Electric-utility executives are cheering the announcement that the federal government will promote standards for interoperability and security of a “smart grid” and that Energy Dept. grants for smart-grid investments and demonstration projects will be greatly enlarged.
On May 18, U.S. Energy Secretary Steven Chu and Commerce Secretary Gary Locke announced the first set of 16 standards required for smart-grid implementation. DOE also will provide $10 million in American Recovery and Reinvestment Act funds to the National Institute of Standards and Technology to support development of the standards.
DOE’s maximum award of ARRA funds for the Smart Grid Investment Grant Program will be bumped up from $20 million to $200 million. Grants for smart-grid demonstration projects will rise from a maximum $40 million to $100 million.
The term “smart grid” encompasses a range of Internet-like communication and control technologies, mostly for distribution systems. Advanced sensing, communication and control capabilities on the system side and “smart” appliances and other devices on the consumer side allow the system and load to communicate to achieve efficiencies. The communication allows both sides to work together to reduce imbalances in the system. Properly operated, a smart grid can allow a utility to meet higher peak demand without adding generation capacity.
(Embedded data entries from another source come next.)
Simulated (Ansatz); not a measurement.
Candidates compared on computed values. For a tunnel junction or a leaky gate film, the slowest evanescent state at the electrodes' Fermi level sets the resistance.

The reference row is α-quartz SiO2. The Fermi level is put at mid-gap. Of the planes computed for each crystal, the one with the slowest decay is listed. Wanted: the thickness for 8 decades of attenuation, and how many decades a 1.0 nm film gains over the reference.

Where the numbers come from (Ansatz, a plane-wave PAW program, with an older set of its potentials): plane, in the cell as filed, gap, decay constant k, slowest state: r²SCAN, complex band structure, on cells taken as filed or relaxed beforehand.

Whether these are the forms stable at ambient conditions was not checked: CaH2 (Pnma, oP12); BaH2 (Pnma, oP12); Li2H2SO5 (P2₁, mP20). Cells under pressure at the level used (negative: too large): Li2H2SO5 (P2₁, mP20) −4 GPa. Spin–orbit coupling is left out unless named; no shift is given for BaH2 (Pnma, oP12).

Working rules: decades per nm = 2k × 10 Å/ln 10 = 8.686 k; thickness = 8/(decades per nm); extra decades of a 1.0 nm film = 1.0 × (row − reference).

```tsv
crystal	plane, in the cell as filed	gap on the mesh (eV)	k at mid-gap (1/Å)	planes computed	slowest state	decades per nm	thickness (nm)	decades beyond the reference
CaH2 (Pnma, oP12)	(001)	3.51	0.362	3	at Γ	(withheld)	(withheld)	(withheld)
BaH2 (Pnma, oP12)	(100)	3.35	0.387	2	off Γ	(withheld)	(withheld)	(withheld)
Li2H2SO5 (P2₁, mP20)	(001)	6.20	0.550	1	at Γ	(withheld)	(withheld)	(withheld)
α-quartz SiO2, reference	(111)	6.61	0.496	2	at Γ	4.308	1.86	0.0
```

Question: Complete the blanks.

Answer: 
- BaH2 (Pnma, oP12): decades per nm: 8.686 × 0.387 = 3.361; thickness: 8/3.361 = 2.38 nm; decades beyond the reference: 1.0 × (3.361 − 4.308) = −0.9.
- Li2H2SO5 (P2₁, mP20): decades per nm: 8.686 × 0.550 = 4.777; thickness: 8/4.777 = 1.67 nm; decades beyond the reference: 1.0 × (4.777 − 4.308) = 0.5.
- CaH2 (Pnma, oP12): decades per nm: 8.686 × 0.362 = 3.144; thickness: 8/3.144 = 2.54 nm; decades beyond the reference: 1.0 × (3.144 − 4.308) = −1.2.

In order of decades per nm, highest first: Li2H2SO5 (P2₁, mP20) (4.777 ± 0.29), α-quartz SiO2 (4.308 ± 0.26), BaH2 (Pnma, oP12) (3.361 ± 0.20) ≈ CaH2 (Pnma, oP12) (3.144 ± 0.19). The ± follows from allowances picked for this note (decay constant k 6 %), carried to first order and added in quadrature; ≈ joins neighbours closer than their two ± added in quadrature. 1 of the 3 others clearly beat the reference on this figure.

But development has been hampered by a lack of standards that are necessary for consistent networked communications and control. Grassroots efforts to date have produced many of the elements of a smart grid.
“We’re past the point of pilot projects for most of this technology,” says Ed Legge, spokesman for Edison Electric Institute, the utility trade group. But standards are needed. “If we don’t get standards going, very little is going to happen,” he adds.